I WAS fortunate to receive my excellent education at York's Queen Anne Grammar School in the 1950s.

When it was closed by the then Labour council, my former history teacher described it as "the murder of the great school."

It saddens me that Frank Dobson, ex-health minister, and Vince Caple, Liberal Democrat treasury spokesman, who both went to York grammar schools, support the destruction of the remaining grammars, the only real chance of a decent education for working-class children, especially in inner cities.

I hear York's parents are mainly happy with standards in their schools. I hope they remain so. I taught in inner London for 25 years, and became horrified by declining standards and achievement. A quarter of children, and in many schools, a higher proportion, leave London primary schools unable to read, write or add up.

Now, New Labour, ignoring the fact that we are Europe's most ill-educated nation, is introducing yet another initiative, yet another curriculum.

Education Secretary Alan Johnson has decreed every lesson should have some content of the promotion of multiculturalism and diversity. Lessons in citizenship sound fine, but only as long as our children are the right kind of citizens, and do not dissent from the political views being taught.

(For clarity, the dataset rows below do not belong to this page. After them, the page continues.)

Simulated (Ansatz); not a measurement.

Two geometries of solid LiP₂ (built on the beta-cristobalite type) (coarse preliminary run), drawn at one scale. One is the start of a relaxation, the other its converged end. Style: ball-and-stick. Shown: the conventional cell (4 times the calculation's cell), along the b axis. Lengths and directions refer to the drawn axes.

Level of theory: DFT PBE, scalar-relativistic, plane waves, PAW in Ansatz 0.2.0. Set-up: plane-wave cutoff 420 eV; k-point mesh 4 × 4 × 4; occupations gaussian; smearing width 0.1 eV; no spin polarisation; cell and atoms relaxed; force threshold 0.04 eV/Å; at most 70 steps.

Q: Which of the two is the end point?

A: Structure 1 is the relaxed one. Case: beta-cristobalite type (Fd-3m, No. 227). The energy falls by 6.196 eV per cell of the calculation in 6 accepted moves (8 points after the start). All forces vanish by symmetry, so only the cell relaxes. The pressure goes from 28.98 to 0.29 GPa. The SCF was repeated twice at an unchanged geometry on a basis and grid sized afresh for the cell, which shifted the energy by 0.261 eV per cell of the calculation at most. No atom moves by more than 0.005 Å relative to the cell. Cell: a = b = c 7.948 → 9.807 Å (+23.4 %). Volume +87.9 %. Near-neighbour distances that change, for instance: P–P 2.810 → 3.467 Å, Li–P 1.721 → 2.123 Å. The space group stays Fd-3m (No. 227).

In my former schools, Muslims were granted permission to remove their children from any lesson of which they did not approve, not only morning assemblies, which were, in any case, increasingly secular. I suggest York parents remove their children from lessons if they feel they have been brainwashed.

Neither should they forget that this Government wants to get as many children as possible into state-run nurseries, all the easier to mould young minds.

Carole Tucker, Hillside Gardens, Highgate, London.